How we cite our quotes: (Chapter.Paragraph)
Quote #1
Joy. If all business days were like this ... but it was more than business, the success of his store. It was a chance to meet a young Japanese couple socially, on a basis of acceptance of him as a man rather than him as a yank or, at best, a tradesman who sold art objects. Yes, these new young people, of the rising generation, who did not remember the days before the war or even the war itself—they were the hope of the world. Place difference did not have the significance for them. (1.33)
It's kind of hilarious to have Childan thinking about it this way. Here's a guy who tends to stereotype the Japanese, and here he is wanting to be treated as an individual, not a member of the "yank" group. He even expresses a hope that there might be some future social unity among them all. This feeling doesn't survive Chapter 7.
Quote #2
With a large folder of bills-of-lading under his arm, Mr. Ramsey appeared. Young, smiling, he advanced, wearing the natty U.S. Midwest Plains string tie, checkered shirt and tight beltless blue jeans considered so high-place among the style-conscious of the day. "Howdy, Mr. Tagomi," he said. "Right nice day, sir." (2.19)

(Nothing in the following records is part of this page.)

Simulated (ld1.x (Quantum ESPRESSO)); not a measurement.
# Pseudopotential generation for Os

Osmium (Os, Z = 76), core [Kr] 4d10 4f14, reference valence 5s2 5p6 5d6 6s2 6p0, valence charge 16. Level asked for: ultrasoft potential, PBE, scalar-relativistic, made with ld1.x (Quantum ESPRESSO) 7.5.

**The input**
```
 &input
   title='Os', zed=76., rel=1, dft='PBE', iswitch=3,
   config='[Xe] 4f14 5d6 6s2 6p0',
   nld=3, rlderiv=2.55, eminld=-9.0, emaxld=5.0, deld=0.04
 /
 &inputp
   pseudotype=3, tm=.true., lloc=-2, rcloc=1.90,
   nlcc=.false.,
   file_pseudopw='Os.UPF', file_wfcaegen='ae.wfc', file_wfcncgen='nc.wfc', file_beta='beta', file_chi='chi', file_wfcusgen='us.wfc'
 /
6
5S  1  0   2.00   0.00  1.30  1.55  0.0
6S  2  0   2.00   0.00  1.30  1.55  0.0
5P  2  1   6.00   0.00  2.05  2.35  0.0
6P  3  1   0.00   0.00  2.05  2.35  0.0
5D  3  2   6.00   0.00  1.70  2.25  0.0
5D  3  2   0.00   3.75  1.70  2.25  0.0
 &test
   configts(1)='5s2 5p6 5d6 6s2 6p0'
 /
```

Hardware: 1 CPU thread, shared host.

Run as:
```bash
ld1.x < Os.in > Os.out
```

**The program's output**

Can we all agree that Ramsey is laying it on a little thick here? As he notes later, he has kept up his ties with "native ethnic patterns" (2.27). But it kind of sounds to us as if he's copying the "high-place" Japanese who are copying American styles.
Quote #3
Was he absolutely properly dressed to enter the Nippon Times Building? Possibly he would faint in the high-speed elevator. But he had motion-illness tablets with him, a German compound. The various modes of address... he knew them. Whom to treat politely, whom rudely. Be brusque with the doorman, elevator operator, receptionist, guide, any janitorial person. Bow to any Japanese, of course, even if it obliged him to bow hundreds of times. But the pinocs. Nebulous area. Bow, but look straight through them as if they did not exist. Did that cover every situation, then? (2.51)
Childan is obsessed with social standing. (Remember in "Themes: Power" how he freaked out when Tagomi mispronounced his name?) Thanks to the POV (thanks, POV), we get a first-row seat to Childan's careful consideration of all the different social situations he might face. That's a guy who is dedicated to society's rules.